Today, human rights defender and representative of the Wayùu indigenous people, Luis Misael Socarras Ipuana*, wrote to European Commissioners Thierry Breton and Didier Reynders asking that the European Union takes strong action to end the cycle of abuse that his and other people around the world are subjected to in cases such as that of the Cerrejón mine. According to Luis Misael:
“La Guajira…has become a sacrificial zone for the sake of multinational companies supplying harmful fossil fuels to Europe in the midst of the climate crisis. While we suffer, European companies are reaping the benefit of the destruction of our sacred landscape through their value chains.”
The local communities’ struggle for justice has been met with human rights violation and blunt impunity, as multiple court sentences in favour of the Wayùu people have been ignored by the state and the companies. Presently, some of the businesses involved are considering withdrawing their investments in the mine, rising leaving the communities with no recourse.
The European Commission is expected to table during the first half of December the Sustainable Corporate Governance Directive, a legal instrument to prevent human rights and environmental abuse in global value chains. Civil society has been calling for the law to also include strong provisions to hold companies to account and to enable access to justice for those affected. As Luis Misael put it:
“a law without liability provisions to hold companies accountable and enabling legal rights to justice for victims will be an enormous missed opportunity and a further harm to our people.”

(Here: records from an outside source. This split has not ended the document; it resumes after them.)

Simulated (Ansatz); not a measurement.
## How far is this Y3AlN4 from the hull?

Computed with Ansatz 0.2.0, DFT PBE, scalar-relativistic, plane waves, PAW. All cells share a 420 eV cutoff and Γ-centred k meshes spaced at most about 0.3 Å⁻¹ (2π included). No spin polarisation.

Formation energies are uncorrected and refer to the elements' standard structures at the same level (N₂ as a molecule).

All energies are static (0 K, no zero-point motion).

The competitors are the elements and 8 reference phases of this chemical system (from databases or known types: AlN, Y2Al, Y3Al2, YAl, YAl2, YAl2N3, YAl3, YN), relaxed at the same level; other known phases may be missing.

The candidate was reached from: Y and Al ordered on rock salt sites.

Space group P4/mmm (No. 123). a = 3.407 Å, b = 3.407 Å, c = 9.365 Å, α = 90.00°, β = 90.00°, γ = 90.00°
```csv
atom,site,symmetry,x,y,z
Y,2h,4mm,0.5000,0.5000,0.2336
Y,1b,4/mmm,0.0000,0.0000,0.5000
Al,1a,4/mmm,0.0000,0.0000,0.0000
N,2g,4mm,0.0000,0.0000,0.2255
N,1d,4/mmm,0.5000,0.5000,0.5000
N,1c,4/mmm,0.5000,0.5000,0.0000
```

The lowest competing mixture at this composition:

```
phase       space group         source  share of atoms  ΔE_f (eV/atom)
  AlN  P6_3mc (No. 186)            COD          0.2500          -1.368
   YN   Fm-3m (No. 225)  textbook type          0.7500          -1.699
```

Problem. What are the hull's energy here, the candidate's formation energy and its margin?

Luis Misael’s letter comes after human rights and environmental defenders Bertha Zùniga Càceres, Ester Kiobel, Saeeda Khatoon, and Kalpona Akter wrote to the Commissioners asking for a strong law enabling access to justice for communities.
* Luis Misael Socarras Ipuana is a human rights defender for the Wayuu indigenous people of La Guajira, Colombia. He is a member of the organisation Fuerza Mujeres Wayúu, which defends water and territory against the impacts of the Cerrejón company’s operations in southern La Guajira.